Sunday 12 October 2014

Adventures in continuous delivery, our build/deployment pipeline

Overview

We have been undergoing a bit of a dev-ops revolution at work. We have been on a mission to automate everything, well as much is as possible. Exciting times but we are still only just setting out on this adventure, I wanted to document where we are currently at.

First a brief overview of what we have. We have many many small windows services, websites and apis each belonging to a service and performing a specific role. I must quickly add we are a microsoft shop. More and more are our services moving towards a proper service orientated architecture. I hesitate to use the term micro services as it's so hard to pin a definition on the term but let's just say they are quite small, focused on a single responsibility.

We have 5 or 6 SPA apps mainly written with durandal and angular. 7 or 8 different APIs serving data to these apps and to external parties. 10 to 15 windows services which mostly publish and subscribe to N service bus queues.

We currently have 8 environments that we need to deploy to (going to be difficult to do this by hand, me thinks) including CI, QA*, Test*, Pre-prod* and live* (* the last 4 are doubled as we deploy into 2 different regions which both operate slightly differently and have different config and testing). This list is growing with every month that passes. We really really needed some automation, when it was just 3 environments in the UK region we just about got by with manual deployments.

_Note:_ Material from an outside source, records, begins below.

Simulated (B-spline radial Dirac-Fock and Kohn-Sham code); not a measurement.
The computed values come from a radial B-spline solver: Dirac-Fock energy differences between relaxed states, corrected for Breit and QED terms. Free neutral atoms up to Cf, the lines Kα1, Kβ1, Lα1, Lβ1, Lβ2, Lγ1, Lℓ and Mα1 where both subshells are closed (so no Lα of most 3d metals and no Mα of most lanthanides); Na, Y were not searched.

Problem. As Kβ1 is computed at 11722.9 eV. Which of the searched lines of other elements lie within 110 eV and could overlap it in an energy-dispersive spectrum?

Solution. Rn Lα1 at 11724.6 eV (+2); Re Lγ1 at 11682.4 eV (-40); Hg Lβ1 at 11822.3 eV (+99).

I'm going to outline how the build pipeline integrates with the deployment pipelines and the steps that we take in each stage. But I'm not really going to concentrate on the actual technical details, this is more of a process document. 

1.0 The build pipeline

We operate on a trunk based development model (most of the time) and every time you check in we run a build that will produce a build artifact, push that in to an artifact repository and then run unit and integration tests on the artifact. 

Fig 1. The build pipeline

Build

1. Run a transform on the assembly info so that the resultant dll has build information inside the details. This aids us determine what version of a service is running on any environment, just look at the dlls properties.
2. Create a version.txt file that lives in the root of the service. This is easily looked at on an API or website as well as in the folder containing a service.
3. We check in all the versions of the config files for all the environments that we will be deploying to and use a transform to replace the specific parts of a common config file with environment specific details (e.g connection strings). Every environment's config is now part of the built artifact.
4. Build the solution, usually with msbuild, or for the SPA apps, gulp
5. If all this is successful upload the built artifact to the artifact repo (the go server)

Test

6. Fetch the built artifact
7. Run unit tests
8. Run integration tests

The test stage is separate so that we can run tests on a different machine if necessary. It also allows us to parallelise the tests running them on many machines at once if required.

Not shown on this diagram are the acceptance tests, these are run in another pipeline. Firstly we need to do a web deploy (as below) then setup some data in different databases and finally run the tests.

2.0 The web deploy pipeline

So far so good, everything is automated on the success of the previous stage. We then have the deployment pipelines of which only the one to CI is fully automated so that acceptance tests can be run on the fully deployed code. All the other environments are push button deploys using Go.
The deployment of all our websites/APIs/SPAs are very similar to each other and the same across all the environments so we have confidence that it will work when finally run against live.

Fig 2. The web deploy pipeline

Deploy

1. Fetch the build artifact
2. Select the desired config for this environment and discard the rest so there is no confusion later
3. Deploy to staging (I've written a separate article on this detailing how it works with IIS powershell and windows)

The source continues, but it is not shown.